Hi students Good Morning “Never step back in your path until you succeed”
Todays UPSC Fact to know
Foreign Direct Investment. It is investment directly into production in a country by a company located in another country either by buying a company in the target country or by expanding operations of an existing business in that country. FDI is done for many reasons including to take advantage of cheaper wages in the country, special investment privileges such as tax exemptions offered by the country as an incentive to gain tariff free access to the markets of the country or the region.
Overvalued Exchange Rate. An official exchange rate set at a level higher than its real or shadow value. Overvalued rates cheaper the real cost of imports while raising  the real cost of exports. They often lead to a need for exchange control.
Poverty Gap. The sum of the difference between the poverty line and actual income levels of all people living below that line.

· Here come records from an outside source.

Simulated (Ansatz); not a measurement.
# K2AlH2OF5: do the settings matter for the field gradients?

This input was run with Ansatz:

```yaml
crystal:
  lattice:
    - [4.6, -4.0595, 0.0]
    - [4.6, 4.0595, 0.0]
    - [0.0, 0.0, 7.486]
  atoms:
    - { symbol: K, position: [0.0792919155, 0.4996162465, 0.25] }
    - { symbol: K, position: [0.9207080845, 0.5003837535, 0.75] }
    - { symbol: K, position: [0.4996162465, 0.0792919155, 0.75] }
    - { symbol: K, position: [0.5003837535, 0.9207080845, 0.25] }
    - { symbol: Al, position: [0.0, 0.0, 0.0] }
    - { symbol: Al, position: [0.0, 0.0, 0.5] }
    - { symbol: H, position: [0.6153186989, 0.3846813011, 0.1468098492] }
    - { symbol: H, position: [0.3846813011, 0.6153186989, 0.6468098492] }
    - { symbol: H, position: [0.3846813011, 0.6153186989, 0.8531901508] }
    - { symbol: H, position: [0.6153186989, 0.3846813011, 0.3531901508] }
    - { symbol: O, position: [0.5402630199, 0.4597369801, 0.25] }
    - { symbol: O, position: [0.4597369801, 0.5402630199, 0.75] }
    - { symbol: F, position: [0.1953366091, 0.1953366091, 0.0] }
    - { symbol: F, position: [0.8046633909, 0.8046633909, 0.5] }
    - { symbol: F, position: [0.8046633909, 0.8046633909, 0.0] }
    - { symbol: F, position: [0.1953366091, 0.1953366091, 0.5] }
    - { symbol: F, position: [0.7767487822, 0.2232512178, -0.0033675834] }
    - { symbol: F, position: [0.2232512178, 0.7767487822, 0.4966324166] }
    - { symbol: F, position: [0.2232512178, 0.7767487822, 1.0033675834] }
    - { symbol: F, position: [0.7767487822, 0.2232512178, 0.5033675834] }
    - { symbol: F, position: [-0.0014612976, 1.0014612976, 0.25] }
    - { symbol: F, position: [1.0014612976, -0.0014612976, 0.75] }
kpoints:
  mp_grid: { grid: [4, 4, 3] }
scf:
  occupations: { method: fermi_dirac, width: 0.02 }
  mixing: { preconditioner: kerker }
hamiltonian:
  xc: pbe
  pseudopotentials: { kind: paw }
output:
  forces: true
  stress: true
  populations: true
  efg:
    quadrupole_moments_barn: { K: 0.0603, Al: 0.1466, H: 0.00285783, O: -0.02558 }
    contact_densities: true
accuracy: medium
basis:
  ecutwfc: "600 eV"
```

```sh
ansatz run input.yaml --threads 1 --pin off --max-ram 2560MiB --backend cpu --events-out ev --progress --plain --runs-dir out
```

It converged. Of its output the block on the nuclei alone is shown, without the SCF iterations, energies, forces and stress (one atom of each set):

Bill of Exchange. A written, dated, and signed three party instrument containing an unconditional order by a drawer that directs a drawee to pay a definite sum of money to a payee on demand or at a specified future date. Also known as a draft. It is the most commonly used financial instrument in international trade.
Capital Account. Part of a nation’s balance of payments that includes purchases and sales of assets, such as stocks, bonds, and lend. A nation has a capital account surplus when receipts from asset sales exceed payments for the country’s purchases of foreign assets. The sum of the capital and current accounts is the overall balance of payments.